PART TWO
In the preceding essay I referred to my mother as Mom, a term which I now realize may be somewhat misleading because it conjures up an image of warmth, affection, nurturing and compassion. This is not to say that my mother was in any way lacking in these fine traits. But in addition to an abiding maternal love she also had certain qualities that a hard upbringing had instilled. Her father, a railroad worker, had died in the 1919 influenza epidemic when she was very young. Her widowed mother had been forced to fend for herself and two children as best she could, a daunting prospect for a largely uneducated female single parent making her way in a rough railroad settlement in an isolated section of the Western North Carolina mountains. My grandmother's troubles were worsened when, soon after the death of her husband, her house caught fire and burned to the ground, nearly causing the death of her son, my uncle, who, by necessity, she had left unattended while out shopping for groceries. She made her way by working as a maid in a hotel, as a domestic and washerwoman, and as a cook in the kitchen of an Episcopal missionary school for the children of needy mountaineers.

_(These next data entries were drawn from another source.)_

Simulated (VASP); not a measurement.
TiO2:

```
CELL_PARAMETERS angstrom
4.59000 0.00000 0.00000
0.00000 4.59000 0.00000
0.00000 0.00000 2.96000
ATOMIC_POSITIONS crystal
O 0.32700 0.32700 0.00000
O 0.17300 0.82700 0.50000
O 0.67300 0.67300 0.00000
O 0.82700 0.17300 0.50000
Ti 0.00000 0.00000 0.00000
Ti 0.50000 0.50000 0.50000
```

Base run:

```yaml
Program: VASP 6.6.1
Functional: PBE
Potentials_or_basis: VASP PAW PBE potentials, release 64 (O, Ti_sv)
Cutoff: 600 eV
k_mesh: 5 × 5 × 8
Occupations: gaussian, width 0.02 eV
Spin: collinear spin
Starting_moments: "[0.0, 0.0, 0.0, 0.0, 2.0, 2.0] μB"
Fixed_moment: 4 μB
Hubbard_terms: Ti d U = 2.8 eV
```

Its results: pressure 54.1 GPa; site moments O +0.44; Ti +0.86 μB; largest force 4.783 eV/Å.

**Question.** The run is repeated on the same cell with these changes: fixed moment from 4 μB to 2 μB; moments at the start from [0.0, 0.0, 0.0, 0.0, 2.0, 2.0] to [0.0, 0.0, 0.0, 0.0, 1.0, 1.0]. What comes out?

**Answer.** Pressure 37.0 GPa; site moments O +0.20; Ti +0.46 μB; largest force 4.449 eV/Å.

Nor was this all. That part of Southern Appalachia, because of its remoteness, had traditionally been populated by feudists, moonshiners and bushwhackers; and early in the twentieth century it not only still harbored dangerous men but, by virtue of its rugged terrain, was often subject to extremely violent weather and severe flooding. This combination of threats had its impact on my grandmother; to the end of her life she feared thunderstorms and the prospect of lawlessness, indeed any sort of perceived danger, in a way that I, a child growing up in a tamer time and place, thought morbid and senseless. But over the years I have come to understand that, to her, such dangers had once been very real and deserving of her fear; time had not erased them, and could not.
Oddly, though, my mother had emerged from this same fraught background with what seemed to me a relentlessly sunny disposition that posed a sharp contrast with my grandmother's dreads and fears. Looking back on her optimism I have often called her a Pollyanna. She seemed to have believed from her earliest years that the world was a bright and promising place and that its dangers were few and could be defeated simply by smiling and believing always in the best outcomes. To this day I cannot understand how she developed and clung to this philosophy, so at variance with her own experience and that of my grandmother. But she did. And a concomitant of that belief was a sort of brusque confidence that if one made up one's mind to accomplish a thing, one was bound to succeed at it. That attitude, coupled with hard work and determination, would always result in good outcomes.
Though this philosophy was a confident and inspiring one, there was also a hard edge to it. My sister, when she was a college student majoring in piano, was preparing for a graduation recital she mentioned that she intended to use sheet music to play the most difficult pieces she had chosen. My mother responded, "No daughter of mine is going to perform a recital reading sheet music"--a baleful declaration, it seems to me now. Likewise, we children were always instructed to behave like small angels both in church and in the community, lest we reflect badly on our father, the minister. Thus it seemed that the survival of his ministry, and of our well-being as a family, depended on the excellence of our behavior. And on our talents. My sister being a pianist in whom my mother could take pride, I was appointed to take voice lessons so that I might stand gloriously in the choir stall and sing solos. I still cringe at the thought of those poor parishioners forced to listen, Sunday after Sunday, to my tremulous screeching.
Still today it is difficult for me to admit, even to myself, that my mother might have been so nakedly ambitious. When I search for the reasons for her ambition, I can't help going back in thought to the poverty and humiliation that must have attended her childhood, and to the shame she may have felt growing up in so constricted and demeaning an environment, without a father, and with a mother who was, in effect, a servant. How much more wonderful to have become the wife of a minister of the Gospel and the mother of two dutiful, talented, college-educated children? People who came to know her always remarked what a great lady she was. She knew everything about etiquette, art, interior decoration, decorum, fashion, all the finer things of life. How had she learned all these things, coming up as she had, in such constricted circumstances? I don't know. I'll never know. But I'm eternally grateful. If not for her, I would never have become a writer. She loved books and caused me to love them and want to write them.
Still, I did not, and do not today, call my mother Mom, though for some reason I used that term in the first installment of this post. I called her Mother. I still do. And that is a term of respect. But it also, I think, sets a certain distance between us. There is a mystery here too, that I have never solved. How could this determinedly positive, ambitious, accomplished and confident woman have emerged from such a deprived and difficult life experience? How could she, during World War Two, have balanced her buoyant optimism against the horrors we contemplated every morning over the newspaper's headlines? How could she insist that good would always triumph over evil? And how then did I become the person I am, infatuated with military affairs and with wars, violence and perversity, writing not about the Prince of Peace but about the worst of human behavior so often overcoming the best?